About Skopje

Skopje

Skopje, is the capital and largest city of the Republic of Macedonia, with about a third of the Macedonian total population. It is the country’s political, cultural, economic, and academic center. It was known in the Roman period under the name Scupi. The territory of Skopje has been inhabited since at least 4000 BC; remains of Neolithic settlements have been found within the old Kale Fortress that overlooks the modern city centre. On the eve of the 1st century AD, the settlement was seized by the Romans and became a military camp.[2][3] When the Roman Empire was divided into eastern and western halves in 395 AD, Scupi came under Byzantine rule from Constantinople. During much of the early medieval period, the town was contested between the Byzantines and the Bulgarian Empire, whose capital it was between 972 and 992. From 1282, the town was part of the Serbian Empire and acted as its capital city from 1346. In 1392, the city was conquered by the Ottoman Turks who renamed the town Üsküp. The town stayed under Ottoman control over 500 years, serving as the capital of pashasanjak of Üsküb and later the Vilayet of Kosovo. At that time the city was famous for its oriental architecture. In 1912, it was annexed by the Kingdom of Serbia during the Balkan Wars and after the First World War the city became part of the newly formed Kingdom of Serbs, Croats and Slovenes (Kingdom of Yugoslavia). In the Second World War the city was conquered by the Bulgarian Army, which was part of Axis powers. In 1944, it became the capital city of Democratic Macedonia (later Socialist Republic of Macedonia), which was a federal state, part of Democratic Federal Yugoslavia (later Socialist Federal Republic of Yugoslavia). The city developed rapidly after World War II, but this trend was interrupted in 1963 when it was hit by a disastrous earthquake. In 1991, it became the capital city of an independent Macedonia.

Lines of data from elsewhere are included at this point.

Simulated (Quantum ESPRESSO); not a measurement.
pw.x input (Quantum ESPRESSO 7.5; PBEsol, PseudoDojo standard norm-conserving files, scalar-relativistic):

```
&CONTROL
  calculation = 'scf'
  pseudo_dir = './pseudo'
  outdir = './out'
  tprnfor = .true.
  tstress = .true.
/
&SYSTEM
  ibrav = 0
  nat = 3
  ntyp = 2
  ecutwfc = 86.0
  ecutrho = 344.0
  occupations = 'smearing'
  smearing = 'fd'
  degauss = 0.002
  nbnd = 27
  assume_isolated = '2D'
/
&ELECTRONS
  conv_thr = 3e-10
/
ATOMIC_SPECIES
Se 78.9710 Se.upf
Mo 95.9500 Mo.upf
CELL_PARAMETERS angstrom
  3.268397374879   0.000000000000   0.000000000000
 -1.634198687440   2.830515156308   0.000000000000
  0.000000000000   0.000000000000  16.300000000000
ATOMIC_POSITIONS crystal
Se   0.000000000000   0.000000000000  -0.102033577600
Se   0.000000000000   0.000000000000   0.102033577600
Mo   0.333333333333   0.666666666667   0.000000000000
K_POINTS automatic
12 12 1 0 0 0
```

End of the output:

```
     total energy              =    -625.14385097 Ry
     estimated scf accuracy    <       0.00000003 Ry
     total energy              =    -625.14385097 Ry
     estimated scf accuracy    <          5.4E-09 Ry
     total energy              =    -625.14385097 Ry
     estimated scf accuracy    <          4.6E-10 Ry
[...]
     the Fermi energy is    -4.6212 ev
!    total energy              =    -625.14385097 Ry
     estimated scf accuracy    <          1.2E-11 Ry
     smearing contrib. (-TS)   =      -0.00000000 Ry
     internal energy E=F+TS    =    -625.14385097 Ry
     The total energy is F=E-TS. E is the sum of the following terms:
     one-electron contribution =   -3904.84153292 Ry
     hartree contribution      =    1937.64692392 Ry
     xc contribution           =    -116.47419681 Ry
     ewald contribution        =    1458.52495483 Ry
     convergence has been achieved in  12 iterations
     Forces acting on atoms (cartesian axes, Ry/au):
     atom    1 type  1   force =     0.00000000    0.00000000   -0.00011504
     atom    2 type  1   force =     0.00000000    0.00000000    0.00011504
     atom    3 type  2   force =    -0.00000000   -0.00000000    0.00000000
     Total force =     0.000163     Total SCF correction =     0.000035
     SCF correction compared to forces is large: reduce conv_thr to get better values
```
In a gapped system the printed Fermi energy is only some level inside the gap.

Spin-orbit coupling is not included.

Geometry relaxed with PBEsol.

Skopje is located on the upper course of the Vardar River, and is located on a major north-south Balkan route between Belgrade and Athens. It is a center for metal-processing, chemical, timber, textile, leather, and printing industries. Industrial development of the city has been accompanied by development of the trade, logistics, and banking sectors, as well as an emphasis on the fields of culture and sport. According to the last official count from 2002, Skopje has a population of 506,926 inhabitants; according to two unofficial estimates for more recent period, the city has a population of 668,518 or 491,000 inhabitants.
Geography
Skopje is located in the Skopje statistical region of northern Macedonia, in the centre of the Balkans, approximately halfway between Belgrade and Athens. The Vardar River, which originates near Gostivar, flows through the city then flows south passing the border into Greece and eventually flowing into the Aegean Sea. The Vardar valley consists primarily of hills and mountains. The city covers an average length of 23 km from east to west and 9 km from north to south. Skopje is located at an elevation of 225 m above sea level. The city’s land area is 1,854 km2
Climate
The city experiences a humid subtropical climate (Köppen Cfa) with an annual average temperature of 13.5 °C (56 °F). Precipitation is relatively low due to the pronounced rain shadow of the mountains to the northwest, being only a quarter of what is received on the Adriatic Sea coast at the same latitude. The summers are long, hot and humid, while the winters are short, relatively cold, and wet. Snowfalls are common in the winter period, but heavy snow accumulation is rare and the snow cover lasts only for few days. In summer, temperatures are usually above 31 °C (88 °F) and sometimes above 40 °C (104 °F). In spring and autumn, the temperatures range from 15 to 24 °C (59 to 75 °F). In winter, the day temperatures are roughly 6 °C (43 °F), but at nights they often fall below 0 °C (32 °F) and sometimes below −10 °C (14 °F). Occurrences of precipitation are evenly distributed throughout the year, being heaviest from October to December and from April to June.